It Is Time to Come Home

A reflection on Imelda Cajipe Endaya’s Filipina DH installation and the enduring realities of migrant women’s labor.

Words Amanda Juico Dela Cruz
Photos courtesy of Silverlens
May 08, 2026

He catches his breath at the shimmer of wings when the birds 
shake droplets loose from their feathers. A light breeze passes 
through the Nipa fronds on the riverbank; fetches faint sounds 
of a church bell calling the faithful to prayer.
It is time to come home.
—"It Is Time to Come Home” by Marjorie Evasco

A feminist. A social critic. A chronicler of women’s labor. A mixed-media artist. A collective practitioner. A founding member of KASIBULAN. So much has already been said about Imelda Cajipe Endaya’s artistic practice. And rightfully so. But more can still be said about her works in the same way that her works still have a lot of things to say.
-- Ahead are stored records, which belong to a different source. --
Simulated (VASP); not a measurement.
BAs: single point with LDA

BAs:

IMELDA CAJIPE ENDAYA, Delubyo, 2023, acrylic, impasto twigs on canvas

Case in point: the Filipina DH installation. It transforms Silverlens’ gallery space into a domestic landscape where everyday tools of care and labor—aprons, brooms, vacuum cleaners, dishware, and laundry implements—become sculptural markers of migrant women’s work. When Judy Chicago exhibited The Dinner Party in 1979, she proved that traditional forms like painting and sculpture can only do so much in embodying women’s lived experience through art, consequently, her use of textile and chinaware—materials practically seen in households and often culturally valued only as craftwork. In Endaya’s installation, the objects operate similarly, but with a sharper socio-political take: that domestic objects are not merely reclaimed as sites of feminine creativity as they are recast as evidence of labor migration and structural inequality experienced by Filipina domestic helpers.

Installation view of FILIPINA DH

The elements in Chicago’s and Endaya’s installations lose their functionality. Chicago’s plates were sculptural relief works, not flat dining surfaces. Meanwhile, Endaya’s were plaster-bonded, turning a functional object into an artifact, into a piece of evidence of labor. Sealed. Restrained. Fossilized. The objects become fixed in time, sitting between protection and confinement.

Nicole Soriano mentions in her exhibition text for Kahapon Muli Bukas, in which Filipina DH is part of, Flor Contemplacion and Sarah Balabagan. These names had come up repeatedly during the mid-90s, which was a turning point as high-profile legal cases exposed the vulnerabilities of Filipino migrant laborers—Contemplacion for her execution in Singapore following a contested murder conviction and Balabagan for her conviction in the United Arab Emirates after killing her employer while resisting an alleged assault. 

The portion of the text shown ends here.